Bumper crops set to ease food costs
December 15, 2008
By Ethel Hazelhurst
Johannesburg – Despite a late start to the planting season, South Africa’s farmers will produce a food surplus, which should result in flat or lower food prices next year.
Ernst Janovsky, the general manager of agribusiness at Absa, said improved supplies would end the surge in food prices, which had contributed to soaring inflation over the past year.
Combined with lower fuel prices – as the international oil price plunged to lower levels – and falling interest rates, the improved outlook for food should help restore consumer confidence. Consumer spending shrank marginally in the third quarter, depressing overall growth in the gross domestic product.
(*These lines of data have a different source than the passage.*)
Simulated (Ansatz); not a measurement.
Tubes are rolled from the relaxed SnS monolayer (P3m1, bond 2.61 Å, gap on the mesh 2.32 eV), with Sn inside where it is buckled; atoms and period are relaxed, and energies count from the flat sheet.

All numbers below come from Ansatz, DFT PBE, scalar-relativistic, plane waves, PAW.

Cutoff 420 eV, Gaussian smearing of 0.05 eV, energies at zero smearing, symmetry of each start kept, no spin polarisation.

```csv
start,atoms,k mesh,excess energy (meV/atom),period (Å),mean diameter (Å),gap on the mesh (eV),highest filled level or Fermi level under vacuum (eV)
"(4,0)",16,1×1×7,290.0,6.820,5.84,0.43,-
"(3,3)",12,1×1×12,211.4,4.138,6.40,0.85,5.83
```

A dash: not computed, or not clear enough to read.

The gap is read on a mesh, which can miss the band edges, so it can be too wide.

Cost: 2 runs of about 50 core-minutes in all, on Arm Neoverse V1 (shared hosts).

Janovsky said farmers should also benefit, despite lower prices. “They can make up for lower prices by selling higher volumes.” And he expected them to make an improved contribution to the economy, resulting in a win-win situation for everyone.
Janovsky said a lack of rain had delayed planting from October to late last month, but he predicted the bulk of the maize, sunflower and soya bean crops would be planted by the end of this week. He said the season was “now moving towards a La Nina” – cooler wet weather, which is good for crops.
Johan Willemse, an agricultural economist at the University of the Free State, said farmers had already reduced their original maize planting plans to avoid creating too large a surplus.
They were currently planting 2.5 million hectares, which would produce 10 million tons of maize. He said 2 million tons, left over from last season, would be exported – 90 percent of it to neighbouring countries.
Janovsky said the bumper crops would cut prices from import-parity to export-parity levels. “In the case of maize, import parity is R2 700 a ton and export parity R1 500.”
Figures from Statistics SA show food producer prices at the agricultural level have been falling since August, when agricultural food prices started to drop. However, food prices at the manufacturing level remained high because of historic input costs.
Over the 12 months to October, domestic producer food prices fell 10.4 percent at the agricultural level and, in the month of October, 2.4 percent. However, at the manufacturing level producer food prices rose 15.6 percent over 12 months and were virtually flat in October.
Consumer food inflation was 17.2 percent over the 12 months to October and rose 1.1 percent in the month.
But Willemse said the impact of the lower producer prices should feed through to consumer prices with a lag of up to six months. He predicted that consumer food inflation would fall to zero in the first half of next year.
Food prices have started to subside globally – The Economist’s food price index has fallen 65 percent from a peak at the end of July.
The UN’s Food and Agricultural Organization said in a report last month: “Prices for most agricultural commodities have dropped significantly? World grain prices have fallen by over 50 percent from their record highs earlier this year.
“International prices for other important foodstuff, such as vegetable oils, oil seeds or dairy products have also drifted downwards, even if they still remain above their longer-term trend levels.
“Rice is still expensive, but prices may follow the path for other foodstuff as the new crop comes on stream [and] export restrictions are relaxed.”
Willemse said the lower prices were also linked to financial instability, which had reduced demand.